Sickboy (interviewed) is currently presenting an exhibition of 16 new works at That Art Gallery in Bristol. Dreamworlds is the first solo show back in his adopted home-city since 2010 and represents a further progression in the development of the painter’s studio practice. Familiar motifs from the artist’s lexicon are still present, such as the fluttering birds which featured more heavily in his early work, depictions of the ephemera and curios which the artist collects and the walking heart that has more recently been made into an editioned sculpture. However, they have been deliberately fragmented, deconstructed or reduced down to just their negative space, before being reassembled and reconfigured. A narrative is now entirely absent and has been replaced with a mood board which contains elements of both the chaos of the contemporary world and the fragmentary nature of dreams; these coalesce on the canvases and anodized aluminum panels as a sort of hypnagogic hallucination.
The works feature an increasing array of painterly techniques. At one end of the spectrum highly-structured Ben Day dots, which are syonymous with the underground comics that adorn the artist’s studio bookshelves, have been utilized; while elsewhere, a mop has been used to create an uncontrollable smear of red paint across the surface of the canvas. The new paintings also demonstrates a continuing shift from bold, primary colors to a more subtle, pastel palette. In contast, the two monochomatic Greyscale Ruler canvases are suggestive of Tomoo Gokita’s post-conceptual nothingness. But in the context of the richly chromatic works which dominates the rest of the show and the two adjacent temple prints which represent a Byzantine positivity, this monochromic nothingness manifests itself more as a kind of nihilistic vision, rather than the passive neutrality of his Japanese counterpart’s paintings.

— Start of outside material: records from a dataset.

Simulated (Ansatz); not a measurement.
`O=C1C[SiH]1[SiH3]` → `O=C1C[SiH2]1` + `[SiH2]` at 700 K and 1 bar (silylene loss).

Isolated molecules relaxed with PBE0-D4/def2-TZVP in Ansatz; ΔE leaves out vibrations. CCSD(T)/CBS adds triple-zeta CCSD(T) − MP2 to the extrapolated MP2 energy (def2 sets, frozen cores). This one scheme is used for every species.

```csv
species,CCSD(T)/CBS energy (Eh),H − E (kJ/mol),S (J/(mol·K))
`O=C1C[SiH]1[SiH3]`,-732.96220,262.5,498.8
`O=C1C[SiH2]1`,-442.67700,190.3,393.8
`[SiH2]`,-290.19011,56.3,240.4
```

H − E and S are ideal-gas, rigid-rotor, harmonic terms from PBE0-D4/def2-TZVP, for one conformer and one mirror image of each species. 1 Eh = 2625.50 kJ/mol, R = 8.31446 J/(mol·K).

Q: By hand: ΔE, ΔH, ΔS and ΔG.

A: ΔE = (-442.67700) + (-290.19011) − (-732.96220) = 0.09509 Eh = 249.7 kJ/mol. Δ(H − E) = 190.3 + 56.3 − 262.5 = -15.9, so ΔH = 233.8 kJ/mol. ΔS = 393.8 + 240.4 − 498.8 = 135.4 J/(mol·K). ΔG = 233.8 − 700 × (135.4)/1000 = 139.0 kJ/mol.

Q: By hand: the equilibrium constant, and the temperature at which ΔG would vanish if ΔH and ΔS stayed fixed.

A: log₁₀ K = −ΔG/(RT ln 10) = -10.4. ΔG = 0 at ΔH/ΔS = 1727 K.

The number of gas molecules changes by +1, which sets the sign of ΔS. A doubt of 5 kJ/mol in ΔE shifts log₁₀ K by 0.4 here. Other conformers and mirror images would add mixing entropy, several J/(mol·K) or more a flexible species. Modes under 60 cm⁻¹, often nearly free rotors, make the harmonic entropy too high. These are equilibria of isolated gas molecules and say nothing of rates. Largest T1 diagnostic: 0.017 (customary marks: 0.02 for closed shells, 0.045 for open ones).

Consistant with the focus on dreams, the paintings invoke a sense of both wonderment and disorientating anxiety. This duality is a feature which is continued in the exhibition’s centrepiece; an Airstream trailer sculpture created in collaboration with the artist Torso. The fine detail of the caravan gives a sense of a post-apocalyptic, dystopia but this is contrasted by the unavoidably redemptive positivity of Sickboy’s slogans and symbology.
The exhibition runs until 24th July 2019 (11am – 6pm, Tuesday to Saturday) at That Art Gallery, 17 Christmas Steps, Bristol, BS1 5BS. Additionally, Sickboy will be releasing the fourth issue of his limited edition Carafanzine zine at the exhibition this Saturday from 12 noon onwards.